From 56-room hotel to twin towers: a decade of escalation at St George's Bay

High-Profile

Summary

The Villa Rosa site at St George's Bay, San Ġiljan, has been the subject of one of Malta's most contentious planning sagas. Owned by Anton Camilleri's Garnet Investments Ltd, the site evolved from a historic villa and modest hotel into a proposal for 789 serviced apartments in twin towers. The planning database captures 9+ applications spanning 1997–2025, revealing a pattern of incremental escalation: each new application or amendment pushed the project larger while the original 2012 approval was renewed repeatedly to keep the baseline permission alive.

Key findings

The application timeline

Case Year Applicant Description Decision
PA/00139/97 1997 Mr Alfred Galea Construct 2 walls to enclose property at Hotel Villa Rosa Refused
PA/01328/02 2002 Dr Alfred Galea Restoration to exterior of Villa Rosa Approved
PA/00603/07 2007 Dr Alfred Galea Conversion of licensed private school to spa and private residence Pending
DN/00881/14 2014 Anton Camilleri Tent installation to cater for functions Approved
DN/00534/15 2015 Anton Camilleri obo Garnet Investments Ltd Installation of temporary covered structure within yard of hotel Approved
DN/00679/15 2015 Anton Camilleri Downgrade from Class 3B to 3A, installation of gas cylinder Approved
PA/02478/16 2012 (filed) Garnet Investments Ltd Attn: Anton Camilleri Demolition of all existing buildings forming part of St. George's Bay Hotel and ancillary facilities, Dolphin House, Moynihan House and Cresta Quay. Construction of Parking facilities, Hotels and ancillary facilities, Commercial Area, Multi Ownership holiday accommodation, Bungalows, Language school Approved
PA/00991/16 2015 Garnet Investments Ltd Attn: Anton Camilleri Change of use of two rooms from apart-hotel to Class 4D Approved
PA/02677/22 2021 Garnet Investments Ltd Attn: Anton Camilleri Sanction external canopies, tables and chairs Approved
PA/07254/22 2022 Garnet Investments Ltd Attn: Adelbert Camilleri Proposed iconic Tourism Complex with a different layout from that approved in PA/2478/16. The proposed amendments comprise clusters of serviced apartments [789 in total] with dedicated amenities, 2 Class 3B Hotels [124 Room Hotel & 132 Room Hotel], Class 4A Offices, a Multi-purpose Hall Pending
PA/06072/22 2022 Garnet Investments Ltd Attn: Mr Anton Camilleri Renewal of PA/02478/16 (original demolition/hotel permission) Approved
PA/07113/23 2023 Garnet Investments Ltd Attn: Adelbert Camilleri Construct a Class 3B Hotel with different layout from PA/2478/16 — 124 Room hotel within 4-storey development below street level with pools, meeting rooms Pending
PA/06401/24 2024 Garnet Investments Ltd Attn: Adelbert Camilleri Construct a Class 3B hotel with different built form from PA/02478/16 — 5 levels below highest street level, 51 hotel rooms Approved
PA/04878/25 2025 Garnet Investments Ltd Attn: Anton Camilleri Renewal of PA/02478/16 (second renewal) Approved

The escalation pattern

PA/02478/16 is the critical baseline: approved in 2012 (filed as 2016), it granted permission for a hotel and mixed-use development. This permission has been renewed twice—in 2022 and 2025—creating a living fallback that keeps the site development-ready indefinitely. Meanwhile, a parallel escalation occurs. PA/07254/22 (filed 2022) proposes a dramatically different development on the same site: 789 serviced apartments in two towers (35 and 27 storeys according to news coverage), plus two hotels (124 and 132 rooms). The critical phrase is "different layout from that approved"—a formulation that allows Garnet to leverage the existing permission as legal cover while pursuing something far larger. The ownership also shifts; Adelbert Camilleri begins appearing in 2022, suggesting a generational transition or restructuring within Garnet Investments.

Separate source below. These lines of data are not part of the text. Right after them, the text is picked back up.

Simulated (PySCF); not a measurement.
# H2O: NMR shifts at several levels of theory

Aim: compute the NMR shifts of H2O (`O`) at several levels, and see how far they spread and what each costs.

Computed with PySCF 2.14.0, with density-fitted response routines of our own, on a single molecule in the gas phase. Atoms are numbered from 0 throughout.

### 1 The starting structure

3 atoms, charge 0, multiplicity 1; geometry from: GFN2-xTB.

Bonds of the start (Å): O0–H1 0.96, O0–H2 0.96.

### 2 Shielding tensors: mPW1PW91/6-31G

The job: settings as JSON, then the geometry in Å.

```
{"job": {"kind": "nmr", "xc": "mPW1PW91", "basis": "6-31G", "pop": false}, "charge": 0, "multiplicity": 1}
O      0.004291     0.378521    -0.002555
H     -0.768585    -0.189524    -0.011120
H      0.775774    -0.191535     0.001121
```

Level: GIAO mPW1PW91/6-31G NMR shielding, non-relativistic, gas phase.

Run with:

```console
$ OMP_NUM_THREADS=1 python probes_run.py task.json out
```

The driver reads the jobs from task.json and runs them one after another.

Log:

The parallel application strategy

Garnet runs multiple applications simultaneously, creating what amounts to a planning portfolio strategy. The original permission (PA/02478/16) is renewed to maintain the fallback. The mega-project (PA/07254/22) is pending review. Meanwhile, separate hotel applications (PA/07113/23, PA/06401/24) decompose the tower proposal into smaller components, each with its own case number. This mirrors a pattern observed in other Maltese megaprojects: by fragmenting a single development into multiple applications, the developer can claim each component is smaller or lower-impact than the whole, and can pursue approvals in sequence rather than face unified opposition.

The ownership trail

The property changed hands between distinct eras:

  • Pre-2007: Dr Alfred Galea held Villa Rosa as a historic property and licensed hotel. Early applications (1997, 2002, 2007) were small-scale (walls, restoration, conversion).
  • 2014 onward: Anton Camilleri, acting on behalf of Garnet Investments Ltd, takes control. The tempo of applications accelerates. Within six months (mid-2014 to mid-2015), three approvals are granted for temporary structures and use changes—operational groundwork for a larger development.
  • 2022 onward: Adelbert Camilleri begins appearing as the applicant contact (or representative) for the towers proposal and subsequent hotel applications, suggesting either generational succession or a legal restructuring of Garnet's operations.

Why this matters

Villa Rosa is a textbook case of how Malta's planning system enables incremental escalation and regulatory arbitrage. A single site, over 28 years, moved from being refused permission for boundary walls (1997) to carrying approval for a 789-apartment twin-tower complex (2022, still pending). The system's permissiveness lies not in any single approval being obviously wrong, but in the chaining logic: each application builds on the last; each renewal extends the timeline; each "different layout" invocation allows the developer to reuse prior approvals as political cover. By maintaining PA/02478/16's validity through renewals while pursuing PA/07254/22, Garnet has hedged its bet—if the towers are refused, a fallback hotel permission exists. If the towers are approved, the prior permissions become irrelevant footnotes. The planning database, read as a narrative, reveals the full architecture of this strategy, from the first refusal in 1997 to the outstanding applications in 2025. This is not anomalous behavior in Malta's system; it is the expected and rewarded approach.